When structure, UX, SEO, and the customer journey are connected, conversion increases
Fotoklok had some visibility in Google, but it was unstable and difficult to convert. The problem was that visibility, content, and the customer journey were not connected. Traffic was unstable, users abandoned the customer journey, and the link between search, landing page, and conversion was not working. We solved it by restructuring how the website connects search, content, and the customer journey, and turned SEO into something that drives business and increases growth, not just traffic. The result was a 30% increase in traffic and a 25% increase in conversion.
The Challenge
Fotoklok sells photo products that customers design themselves, which means the user needs to go through several steps before a purchase is made. This means that every part of the experience – from the first click to the completed order – affects the outcome. The problem was that few visitors made it all the way to purchase, which was the result of structure, content, and UX not working together. This resulted in many visitors leaving before they even started creating a product.
1. Fragmented structure
Fotoklok’s visibility for important keywords such as photo book and photo calendar varied significantly, for example, making traffic unpredictable and even harder to convert. The cause was the website’s fragmented structure. The pages were not connected in a logical way, which made it unclear to Google what was relevant, and to the user where the right content was.
It was not clear enough what the user should do, how to proceed, or what the next step entailed. The design was also outdated and did not provide the right support in the decision-making process. For a user who was not already familiar with the service, the threshold was high.
This is a situation we often see. The traffic exists, but the experience is not clear or relevant enough to convert.

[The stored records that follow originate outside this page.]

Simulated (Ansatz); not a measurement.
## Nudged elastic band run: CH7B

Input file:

2. Different messages in search and on the site
At the same time, there was a gap between what Fotoklok communicated in the search result and what they communicated on the site. The content was not sufficiently adapted to the user’s intent and the message in the search result was not followed up on the landing page. This created wrong expectations and increased drop-offs.
This directly impacted the customer journey. Navigation, category pages, and content did not provide sufficient support to take the user forward, and the path to purchase became unnecessarily complicated and required more decisions than necessary.
3. Technical deficiencies
Underlying technical deficiencies further compounded the problems by affecting indexing, performance, and stability. Our challenge therefore became to get SEO, UX, and technology to work together, so that the right users not only find the website, but also convert.
Goal
The goal was to increase conversion from both existing and new traffic. This meant both increasing the inflow of relevant traffic from Google and simultaneously getting more visitors to complete purchases. The focus was not on individual SEO metrics or design changes in themselves, but on improving conversion and the customer journey, and thereby the actual business result.
Strategy and Approach
Our strategy was to work with how the entire experience functions, not to optimize individual parts separately. We started from a fundamental question: What does it take for a visitor to actually become a customer? To answer that, we needed to understand both what the user is searching for and what they expect when they arrive on the site.
We focused on three areas: Structure and content, consistent messaging, and UX and the customer journey.
1. Structure and content
We analyzed which searches convert and how the website performed in relation to them. Based on that, we defined which pages were needed, how they should be structured, and what content they should have. This made the signals to Google clearer and the content more relevant to the user.
2. Consistent messaging
We ensured that messaging and content were connected between search results and landing pages, so that the user encountered the same offer throughout. This reduced drop-offs and increased the precision of the traffic.
3. UX and the customer journey
To simplify the customer journey, we also developed UX-related requirements specifications and mockups that our Ukrainian partner Turum-burum brought to life. They also contributed important expertise in conversion.
The navigation was simplified, the category pages provided better overview, and the product pages made it clear what the user should do next. This reduced friction and made the path to purchase shorter and more intuitive. In parallel with this, we addressed technical issues affecting indexing, performance, and stability, prioritized by business impact.
The work was driven as an implementation project where analysis, prioritization, and implementation were connected, which created momentum and ensured that changes were actually carried out.
The Result: 30% more traffic and 25% more conversion
When structure, content, SEO, and UX started working together, traffic increased by 30% and conversion by 25%. In addition, the customer journey became clearer and the website more user-friendly.
More stable rankings generated more relevant traffic. A consistent message reduced drop-offs. A clearer customer journey made it easier to go from search to purchase. The effect was also visible in advertising. When more visitors converted, the value of the purchased traffic increased, without the cost of traffic needing to increase.
The most important result was therefore not a single figure, but that the business per visitor improved. That resulted in very dramatic improvements.